Holidays and Addiction = UGLY.
We have had our fair share over the last 6 years. The day; whether it was Easter, Thanksgiving or Christmas or any other Holiday on the calendar I could be assure that some sort of chaos would ensue.
It never seemed to fail that before dinner was even finished my addict would be insisting that someone had to take him somewhere… friends, down the street, the next town. Anywhere but where he was. I now know that it was because he HAD to score his next hit, without it he would be dope sick and that to him was uglier to face then bringing complete chaos to the dinner table.
I wasn’t sure what to expect as we prepared for Thanksgiving. My son, now clean nearly 6 months was getting excited over a family holiday. I chose not to get my hopes up that this time would be different. As we sat around the table for dinner the week before Thanksgiving, my daughter asked what she could bring… normal… but what happened next wasn’t.
My son asked “what can I bring?”
Tears started to fill my eyes as I looked at my addict man/child with a moment of pride. I told him he could brings rolls
He seemed very pleased.
As Thanksgiving eve rolled around off to the grocery store I went. As I gathered up the things my husband told me to get (yes he does the cooking). I also grabbed rolls. My son, though he had been paid, had not picked them up or planned as he said he would (or so I thought).
When I got home and started unloading my collection of Holiday necessities, my son comes in from out back and says “good your home… can you take me to the store so I can get the rolls”… yaa about that.
He was very disappointed that I didn’t believe in him…. Oh I have so much work to do in my own Recovery walk…
The next morning we discovered we forgot a few things. I was so BLESSED to hear my son say… take me to the store I will get them for you…
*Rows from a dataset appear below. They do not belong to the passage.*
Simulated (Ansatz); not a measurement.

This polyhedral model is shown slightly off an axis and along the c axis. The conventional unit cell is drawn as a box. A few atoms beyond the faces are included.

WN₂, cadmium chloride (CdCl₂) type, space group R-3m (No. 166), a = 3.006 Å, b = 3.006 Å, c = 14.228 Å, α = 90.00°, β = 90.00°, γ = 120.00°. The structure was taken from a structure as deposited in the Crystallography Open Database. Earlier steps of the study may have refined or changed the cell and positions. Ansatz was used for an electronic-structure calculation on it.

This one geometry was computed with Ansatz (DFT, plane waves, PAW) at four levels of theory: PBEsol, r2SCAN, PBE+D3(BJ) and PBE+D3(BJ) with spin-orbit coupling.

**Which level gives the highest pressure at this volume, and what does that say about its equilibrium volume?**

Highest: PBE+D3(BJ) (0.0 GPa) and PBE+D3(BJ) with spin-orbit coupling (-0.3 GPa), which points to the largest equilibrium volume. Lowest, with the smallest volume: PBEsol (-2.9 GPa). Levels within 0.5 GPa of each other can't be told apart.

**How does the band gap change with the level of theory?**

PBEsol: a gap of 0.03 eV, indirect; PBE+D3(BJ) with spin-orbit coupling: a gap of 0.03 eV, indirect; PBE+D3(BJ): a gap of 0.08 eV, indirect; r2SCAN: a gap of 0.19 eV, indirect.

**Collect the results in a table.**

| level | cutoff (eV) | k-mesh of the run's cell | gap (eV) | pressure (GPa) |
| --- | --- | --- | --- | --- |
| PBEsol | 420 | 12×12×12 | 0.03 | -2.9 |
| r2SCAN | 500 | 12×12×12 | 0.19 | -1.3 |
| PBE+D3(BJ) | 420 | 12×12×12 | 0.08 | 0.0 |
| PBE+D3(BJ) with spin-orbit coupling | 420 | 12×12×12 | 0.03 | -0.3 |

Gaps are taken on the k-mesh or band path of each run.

I have to add that this was the first Holiday that my son stayed ALL day. No request to leave. It was such a joy to sit at the table with him, have family conversation (ok it was looking through all the Black Friday adds talking about Christmas)… but most of all it was a real time of thanksgiving. Thankful that for today I have my son back. Clean, clearer minded then he has been in a long time, that we experienced family like we hadn’t in a long time. Now that is Thanksgiving.